During the episcopate of Msgr. Delebecque (1838-1864) nine American bishops sent two of their colleagues to ask priests from the Diocese of Ghent, intending to place under their direction and instruction the seminary which they proposed to found at Troy, New York. Msgr. Delebecque acceded to this request, and in the month of August, 1864, MM. van den Hende, Gabriels (now Bishop of Ogdensburg), Roelants, and Puissant embarked for America. The Diocese of Ghent continued its collaboration in the seminary at Troy until July, 1896. It was also at Ghent and under the auspices of Msgr. Delebecque that the work was founded, in 1859, which is now known as le Denier de Saint Pierre, i.e. Peter’s Pence.
Among the clergy of Ghent Jean-Francois Van de Velde (1743-1823) is most deserving of notice. While he acquired a well-merited reputation as professor of Holy Scripture at the University of Louvain, and his published and manuscript works place him in the front rank of the theologians of his time, he is chiefly entitled to notice for the important part which he played in the religious affairs of his country, first, under Joseph II, by his intrepid opposition to the decrees with regard to marriage (1784), and later, under Napoleon, by his decisive intervention at the national council, which the emperor assembled at Paris in 1811, and where, as the counselor of Msgr. de Broglie, he presented a “Mémoire sur l’incompétence du concile national à changer la discipline de l’ Eglise, en vertu de laquelle le Pape seul donne l’institution canonique aux eveques nommés” (Memorandum concerning the incompetency of the national council to alter the discipline of the Church, in virtue of which the pope alone confers canonical institution on the nominated bishops).
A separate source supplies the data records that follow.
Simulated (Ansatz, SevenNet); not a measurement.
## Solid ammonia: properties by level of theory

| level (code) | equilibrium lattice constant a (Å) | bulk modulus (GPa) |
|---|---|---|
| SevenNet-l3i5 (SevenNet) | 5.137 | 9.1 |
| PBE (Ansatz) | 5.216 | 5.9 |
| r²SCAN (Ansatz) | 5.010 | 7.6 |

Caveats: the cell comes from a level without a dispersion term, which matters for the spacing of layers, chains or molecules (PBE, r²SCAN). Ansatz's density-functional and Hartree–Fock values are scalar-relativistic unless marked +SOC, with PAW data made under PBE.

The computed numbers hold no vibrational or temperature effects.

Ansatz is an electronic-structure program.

One who was well entitled to be called “the Vincent de Paul of Belgium” also deserves mention. The inexhaustible charity of Canon Pierre-Joseph Triest (1760-1836) was extended to all human miseries, and for their more efficacious relief he founded in succession the Sisters of Charity (1803), the Brothers of Charity (1807), the “Association of Maternal Charity” (1822), the Brothers of St. John of God (1825), and the Sisters of the Holy Childhood of Jesus (1835).
We shall speak only of the first and second of these institutions, the development of which was truly extraordinary. The Sisters of Charity now number more than 1300, and their benevolent activity is spread throughout Belgium, Holland, England, the Congo, India (Punjab), and Ceylon. They are engaged not only in the instruction of children, but give intelligent and devoted care to deaf mutes, the insane and incurables. In Europe more than 6000 infirm are sheltered in their houses. The Congregation of the Brothers of Charity, which numbers about 1000 religious, is spread throughout Belgium and has been extended successively to Canada, the United States, England, Ireland, and the Netherlands. At present it possesses 44 establishments where more than 6000 insane, aged, and sick persons and many other unfortunates are cared for. The Brothers teach and care for more than 11,000 children and poor youths, 440 deaf mutes and blind persons, 450 youthful delinquents and 1000 foundlings.
Truly remarkable religious monuments of the diocese are: the cathedral of Saint-Bavon and the churches of Saint-Nicholas, Saint-Jacques, and Saint-Michel at Ghent, the church of Saint-Martin at Alost, and the churches of Notre-Dame and Sainte-Walburge at Oudenarde. From an architectural point of view the cathedral of Saint-Bavon at Ghent is one of the most beautiful churches in Belgium and is undoubtedly the richest in objects of art. Among its numerous works of sculpture the tomb of Bishop Triest, by Jerome Duquesnoy, is incontestably the masterpiece, and has been rightfully called “the most beautiful work of national statuary”. The cathedral of Ghent is deservedly famous for the immortal altar-piece of the brothers Hubert and Jan Van Eyck, known as “The Adoration of the Lamb“, which was completed in 1432. The cathedral now possesses only the central panel of the picture, the most important portion of the work. The side panels are at Berlin and at Brussels.